The WTO is made up of 142 Members and operates on a basis of consensus. This means all Members are equal under the rules. It means all Members have the right to participate in decision-making. Consensus means all Members have veto power. WTO agreements are negotiated by Ambassadors representing their respective countries. Before the agreements enter into force, they are referred back to Governments. Governments are in turn accountable to parliaments who are responsible for passing legislation because our agreements must be ratified by legislators. Every two years, we are held accountable and given direction at a Ministerial Conference.
We are steadily improving the position and participation of non-resident WTO members and helping more modest missions in our work in Geneva. Work is underway by Members in important areas of internal and external transparency.
Our owners jealously defend their rights and prerogatives. Even having these symposia is controversial and not universally supported. Let me share why. Many Ministers and Ambassadors say it is not the job of the WTO to embrace NGOs and civil society. They say that should be done at the national level in the formation of national policy positions. They are correct but only 90% correct.
Now, because I have been so polite and have given you a message of welcome, may I ask for your assistance. Nothing upsets our owners more than the mindless, undemocratic enemies of the open society who have as a stated aim the prevention of Ministers and our leaders from even meeting. Imagine the attitude of the Minister from South Africa who was imprisoned during South Africa's struggle for freedom when faced with this attitude in the streets of Seattle. Or the Swedish Minister who wanted to focus on issues of sustainable development, Aids and how to extend freedoms we take for granted across a wider Europe, yet had his leader's conference attacked.
It would strengthen the hand of those who seek change if NGOs distance themselves from masked stone-throwers who claim to want more transparency, anti-globalization dot.com-types who trot out slogans that are trite, shallow and superficial. This will not do as a substitute for civilized discourse.
Who is to blame? There is enough blame for all of us to share. Perhaps we could consider new principles of engagement. A debate should be held and understandings reached between civil society, the international institutions and Governments for a code of conduct that could include:
rejection of violence
from NGOs as to their membership, their finances, their rules of
business and foundations should insist on rules of transparency
and adhere to an agreed “code”, before they provide funding.

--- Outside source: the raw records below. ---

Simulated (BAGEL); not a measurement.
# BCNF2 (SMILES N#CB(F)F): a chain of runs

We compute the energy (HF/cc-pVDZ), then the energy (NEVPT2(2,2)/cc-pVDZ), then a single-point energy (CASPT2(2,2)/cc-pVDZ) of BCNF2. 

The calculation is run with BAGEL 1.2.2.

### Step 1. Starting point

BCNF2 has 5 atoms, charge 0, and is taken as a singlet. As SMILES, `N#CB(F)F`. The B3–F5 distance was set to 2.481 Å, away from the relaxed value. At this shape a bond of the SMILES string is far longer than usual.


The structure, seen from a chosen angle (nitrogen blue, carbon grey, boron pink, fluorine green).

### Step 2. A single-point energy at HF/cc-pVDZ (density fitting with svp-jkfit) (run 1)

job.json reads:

Governments and their institutions should, in return, give those who follow such rules a stake in the process. And we need to accept that there is a fundamental difference between transparency and participation on the one hand and negotiations on the other — which in the end only Governments can do.
If a group wish to help draft such a set of guidelines, I promise to look at it and talk to other institutions and Governments.
Let me turn briefly to the current WTO work programme. Key decisions will be taken in the weeks and months ahead — decisions that will have a far-reaching impact on the future of the world trading system. At the Ministerial Conference to take place in Doha in November, we must leave the WTO stronger and more open, ready to play its full part in international trade relations. To achieve this, I believe we must launch a new round or a wider set of negotiations. There are several reasons why we need this.
The economic argument for a new round is compelling. Cutting by a third barriers to trade in agriculture, manufacturing and services would boost the world economy by $613 billion, according to one study from Michigan University. That is equivalent to adding an economy the size of Canada to the world economy. Doing away with all trade barriers would boost the world economy by nearly $1.9 trillion, or the equivalent of 2 Chinas. Of course, these are only estimates. Reasonable people can quibble about the exact size of the gains from a new round. But the basic message from study after study is clear: a new round brings huge benefits.
We are making progress on market access for LDCs because of EU leadership, the US-Africa bill, and other initiatives. Twenty-nine countries have made more access available, we must do more but can best get final progress inside a wider negotiation.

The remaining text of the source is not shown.